PIX was founded in 2010 as an initiative to investigate, engage and archive broad and expansive fields of contemporary lens-based practices and creative writing, with a specific focus on India, later encompassing the wider South Asia region. Its concerns range from media evolution, regional/cultural representational specificities, and visual histories: their conceptual standing, movement, transmission, appropriation and distinct interrelationship with the allied arts. Since its inception, PIX has completed projects in India, Iran, Pakistan, Sri Lanka, Afghanistan, Nepal and Myanmar.
ASAP’s Publication division partially funded PIX’s latest publication Passages: A Subcontinental Imaginary, which is available online and in a physical format. The issue addresses the question of globalising South Asian (arts) representation by consolidating diasporic community perspectives in both written and image-based forms in order to explore the unstable politics of curating/writing regional visual histories. Drawn primarily from an open call for submissions, the image selections and commissioned texts attempt to recalibrate the politically bound arena of South Asia into creative socio-cultural formations and links. The digital issue and printed publication were launched in March 2022. 

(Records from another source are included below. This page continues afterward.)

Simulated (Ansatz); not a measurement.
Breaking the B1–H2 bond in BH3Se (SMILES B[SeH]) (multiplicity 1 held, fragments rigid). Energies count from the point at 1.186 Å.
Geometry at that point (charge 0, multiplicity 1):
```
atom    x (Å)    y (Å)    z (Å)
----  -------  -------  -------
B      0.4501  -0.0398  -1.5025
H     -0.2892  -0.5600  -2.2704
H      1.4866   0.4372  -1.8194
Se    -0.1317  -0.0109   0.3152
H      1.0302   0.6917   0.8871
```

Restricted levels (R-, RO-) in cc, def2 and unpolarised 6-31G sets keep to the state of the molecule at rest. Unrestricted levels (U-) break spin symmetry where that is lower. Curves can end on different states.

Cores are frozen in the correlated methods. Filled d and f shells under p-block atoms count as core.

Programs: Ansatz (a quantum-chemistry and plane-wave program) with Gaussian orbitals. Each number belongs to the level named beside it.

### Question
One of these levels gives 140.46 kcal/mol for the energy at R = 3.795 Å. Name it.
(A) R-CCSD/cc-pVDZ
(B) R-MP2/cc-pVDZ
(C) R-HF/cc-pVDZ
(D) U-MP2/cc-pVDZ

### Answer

PIX’s partnership with ASAP was centred on re-evaluating existing discourses in South Asian art. The open call for image and text submissions around experiences of diaspora resulted in PIX editing photo series and commissioning reflective texts that addressed the challenges of representation. Alongside the publication which featured 15 artists and writers, the editorial team conducted 3 conversations with artists and writers to expand upon the notion of 'location' as a key variable in practice. These discussions explored pedagogic methods around questions of identity and origins. Our research and publication was also shared online and on social media to widen viewership and participation. Following the launch of our publication in March 2022, Smriti Mehra at ASAP connected us with Camberwell University of the Arts, leading to an online talk “PIX and the South Asian Imaginary” with Global Photographies Network. These conversations helped us to engage with international communities and find affinities with others who are engaged with notions of the transnational. With our publication and programmes we were able to address emergent global shifts during a turbulent time when both migration and refugee crises have been intensified through recent political events.